Extrinsic evidence “is extraneous and is not intimately connected or blended with the factual circumstances of the charged offense.” Murry, 31 F.4th at 1291. If the Court determines the evidence at issue is extrinsic, it must conduct a Rule 404(b) analysis. Kupfer, 797 F.3d at 1238.
2. Rule 404(b)
Rule 404(b) provides, in pertinent part:
Evidence of a crime, wrong or other act is not admissible to prove a person's character in order to show that on a particular occasion the person acted in accordance with the character. ...
This evidence may be admissible for another purpose, such as proving motive, opportunity, intent, preparation, plan, knowledge, identity, absence of mistake, or lack of accident.Fed. R. Evid. 404(b). There are four factors to assess admissibility under 404(b): (1) whether the evidence is offered for a proper purpose, (2) its relevancy, (3) whether the probative value of the evidence is substantially outweighed by the prejudicial effect, and (4) the availability of a limiting instruction. Huddleston v. United States, 485 U.S. 681, 691 (1988); United States v. Mares, 441 F.3d 1152, 1156 (10th Cir. 2006); United States v. Zamora, 222 F.3d 756, 762 (10th Cir. 2000).

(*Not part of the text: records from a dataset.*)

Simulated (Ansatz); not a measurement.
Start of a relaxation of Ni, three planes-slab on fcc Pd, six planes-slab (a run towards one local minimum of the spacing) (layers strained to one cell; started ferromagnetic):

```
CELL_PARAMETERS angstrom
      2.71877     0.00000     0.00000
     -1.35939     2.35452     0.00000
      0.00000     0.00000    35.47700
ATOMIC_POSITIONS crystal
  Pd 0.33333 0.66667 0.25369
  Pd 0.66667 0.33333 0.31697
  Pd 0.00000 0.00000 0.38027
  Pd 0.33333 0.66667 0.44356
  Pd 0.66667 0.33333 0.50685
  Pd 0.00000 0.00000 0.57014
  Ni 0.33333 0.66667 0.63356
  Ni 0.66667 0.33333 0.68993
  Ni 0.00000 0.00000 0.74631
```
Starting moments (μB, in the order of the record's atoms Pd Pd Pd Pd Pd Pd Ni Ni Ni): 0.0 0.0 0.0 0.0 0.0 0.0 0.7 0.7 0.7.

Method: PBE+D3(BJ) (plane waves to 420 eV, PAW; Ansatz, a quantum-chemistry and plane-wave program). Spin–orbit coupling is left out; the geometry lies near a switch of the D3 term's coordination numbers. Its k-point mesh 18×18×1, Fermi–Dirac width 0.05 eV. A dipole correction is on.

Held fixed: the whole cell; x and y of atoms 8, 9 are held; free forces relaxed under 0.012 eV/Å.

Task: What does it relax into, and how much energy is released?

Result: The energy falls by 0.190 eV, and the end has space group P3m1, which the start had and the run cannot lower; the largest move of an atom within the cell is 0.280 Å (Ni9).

Two initial definitions are useful. Regarding the second factor, Rule 401 defines relevant evidence as having “any tendency to make a fact more or less probable than it would be without the evidence; and . . . the fact is of consequence in determining the action.” Fed.R.Evid. 401. And regarding the third factor, “[e]vidence is not unfairly prejudicial simply because it is damaging to [a party's] case.” United States v. Caraway, 534 F.3d 1290, 1301 (10th Cir. 2008) (quotation omitted). Rather, it must have “an undue tendency to suggest decision on an improper basis, commonly, though not necessarily, an emotional one.” Id. In other words, evidence is unfairly prejudicial if it “tends to affect adversely the jury's attitude toward the defendant wholly apart from its judgment as to his guilt or innocense [sic] of the crime charged.” United States v. Ford, 613 F.3d 1263, 1268 (10th Cir. 2010) (emphasis in original) (quotation omitted). “In weighing the probative value of evidence against unfair prejudice, district courts must give the evidence its maximum reasonable probative force and its minimum reasonable prejudicial value.” Murry, 31 F.4th at 1291 (internal quotations omitted).
B. Analysis
1. Defendant's behavior toward S.S.
The Government claims that evidence of Defendant's alleged repeated entry into a bathroom while S.S. showered is intrinsic evidence because it shows context, “more than a lack of concern for [children's] privacy,” Defendant's “desire for sexual gratification,” and his “opportunistic approach to finding that gratification in the minor children in his care whenever and wherever he could.” Dkt. No. 62 at 22-24. The Court agrees. Defendant allegedly exploited his ten-year-old child A.T's bathing time to seek sexual pleasure for himself. Defendant's behavior toward his then twelve-or-thirteen-year-old step-child S.S. is germane background material directly connected to factual circumstances of this charge because it demonstrates he had a practice of entering bathrooms occupied by minor females who were bathing and who were of an age that did not need parental assistance for hygiene.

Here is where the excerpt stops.